NEW YORK CITY-A crane collapsed just after 8:00 a.m. at a construction site near 91st Street and First Avenue on Manhattan’s Upper East Side, according to witnesses and officials. One person has died from the incident, according to local news reports.
The collapse occurred two months after a tower crane collapsed on 51st Street between Second and First avenues, killing seven people. The New York Fire Department said that it has pulled people from the wreckage, but their conditions were not immediately known.
According to published reports, the building under construction at the site is the Azure, a 245,000-sf building being constructed at 333 East 91st St. between First and Second avenues by the DeMatteis Organizations and the Mattone Group.
A resident at 1760 2nd Ave., an apartment building which overlooks the construction site, saw the collapse a “few minutes after eight o’clock.” The resident says the “top piece” fell off, referring to the pivoting boom arm which sits atop the crane. The arm crashed into the street below at the corner of 91st Street and 1st Avenue, caving in part of the northeast corner of the Electra, an apartment building at 354 E. 91st St.
The boom of the crane is man-operated from a cabin at the joint of the arm. The resident believes the operator was still in the crane, operating the turret, when it fell “because the guys start at 7:30.” There was no comment to Globest.com inquiries about the condition of the operator.
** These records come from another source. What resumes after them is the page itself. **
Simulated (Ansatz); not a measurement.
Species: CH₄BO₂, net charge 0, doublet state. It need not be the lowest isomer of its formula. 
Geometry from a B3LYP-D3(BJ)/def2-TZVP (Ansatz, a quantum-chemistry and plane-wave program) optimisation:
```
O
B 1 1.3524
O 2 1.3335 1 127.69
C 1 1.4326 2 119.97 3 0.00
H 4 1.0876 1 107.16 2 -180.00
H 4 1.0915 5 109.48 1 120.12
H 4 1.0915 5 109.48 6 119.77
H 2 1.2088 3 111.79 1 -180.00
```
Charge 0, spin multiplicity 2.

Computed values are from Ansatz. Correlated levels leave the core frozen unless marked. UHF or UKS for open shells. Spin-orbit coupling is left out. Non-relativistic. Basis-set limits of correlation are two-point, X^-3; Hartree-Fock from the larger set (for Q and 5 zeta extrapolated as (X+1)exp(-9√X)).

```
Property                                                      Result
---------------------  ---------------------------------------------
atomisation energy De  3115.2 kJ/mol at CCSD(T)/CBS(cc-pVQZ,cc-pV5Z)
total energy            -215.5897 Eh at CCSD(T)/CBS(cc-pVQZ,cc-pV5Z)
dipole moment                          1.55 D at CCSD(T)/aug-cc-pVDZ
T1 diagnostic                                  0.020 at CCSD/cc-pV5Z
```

A resident at the 23-story Electra tells GlobeSt.com that the crane collapse mostly damaged the top floor, where the administration office is. He explained that there was some flooding on the 4th floor, and the crane tore off a 19th floor balcony. “Last week, Thursday I believe, there was a 40-foot extension added to the crane. They wouldn’t let us leave the building,” he explains. “As of now, we are told we are not allowed back in the building.”
The cause of today’s crane collapse has yet to be determined, but clearly, construction safety is still a concern. In April, the city’s buildings commissioner, Patricia Lancaster, was forced out of her job and an extensive review of the city’s cranes was conducted in the aftermath of that March accident.